When you flip houses for a living, you keep a lot of things in storage. We live in the properties we flip, but we don’t unpack everything with each move. Special items like old family pictures stay tucked away in storage until we find a permanent place. Lucky for me, I picked up several tricks of the archivist’s trade during a brief stint as a volunteer in a small museum. If you’ve got old pictures in storage, it is essential that you store them correctly. Contrary to popular belief, they need much more than a dry, dark spot. Here’s a checklist to help you make sure you’re doing the best for your photographs.
You Need a Frame
Wood frames are beautiful, but they can damage a photograph. Over time, wood emits acids that will turn the picture’s paper yellow. Switch to a metal frame to be safe. For museum-quality preservation, call around to a few framing shops to find an archive-quality metal frame. These frames use a special backing that will give your picture an extra layer of protection from acid and moisture. If you plan to hang your pictures while you protect them, look for a frame made with glass with UV protection.
If you have to re-frame your picture, put on a pair of cotton gloves first. The oil on your hands will eat away at the picture over time. You won’t be able to see it now, but come back in a few years and there will be light finger print marks ruining your favorite family photo. If there is already fingerprint damage or other markings on the picture, have it restored by a professional before you frame it. Those little problems will only get worse over time.

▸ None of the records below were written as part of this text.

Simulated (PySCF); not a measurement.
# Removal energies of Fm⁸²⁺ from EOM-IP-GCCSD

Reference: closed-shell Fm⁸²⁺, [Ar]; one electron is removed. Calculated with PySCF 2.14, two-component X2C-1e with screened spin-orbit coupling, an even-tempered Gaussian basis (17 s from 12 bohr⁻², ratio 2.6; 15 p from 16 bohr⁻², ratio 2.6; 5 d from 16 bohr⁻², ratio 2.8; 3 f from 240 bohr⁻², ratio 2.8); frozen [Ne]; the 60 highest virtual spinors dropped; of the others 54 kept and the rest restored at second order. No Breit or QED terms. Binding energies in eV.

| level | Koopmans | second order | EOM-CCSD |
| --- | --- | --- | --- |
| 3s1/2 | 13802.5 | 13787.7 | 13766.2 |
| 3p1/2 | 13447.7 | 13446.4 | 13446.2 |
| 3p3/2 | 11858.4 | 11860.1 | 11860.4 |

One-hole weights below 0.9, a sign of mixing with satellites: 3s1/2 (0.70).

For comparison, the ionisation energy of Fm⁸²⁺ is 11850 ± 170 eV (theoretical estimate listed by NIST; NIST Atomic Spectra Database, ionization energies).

Over time, light fades pictures. Store your framed pictures in a dark spot that is rarely exposed to light. The attic or back of a closet is a good place to start. Wherever you store your pictures, the temperature should remain around room temperature with low humidity. If you know it get’s muggy where you live, place a hygrometer in the room. If the humidity is over 45 percent, keep a humidifier running or move the pictures to a climate-controlled storage unit.
Keep them Protected
Stack multiple frames vertically and lean them against a wall. Drape a sheet or moving blanket over them to further control the climate right around them. If your pictures are invaluable, put them in a fireproof box. You can store other items in there as well and you won’t lose any irreplacable items in case of a disaster.
Even in a museum, stored items are checked on once in a while. Pull out the frames once a year and give them a once over. Put on your cotton gloves and open up the frames. Give them the once over and look for signs of insect, acid or moisture damage. Leave each frame open for around 10 minutes to allow the paper to discharge any gas that’s been building up over the past year.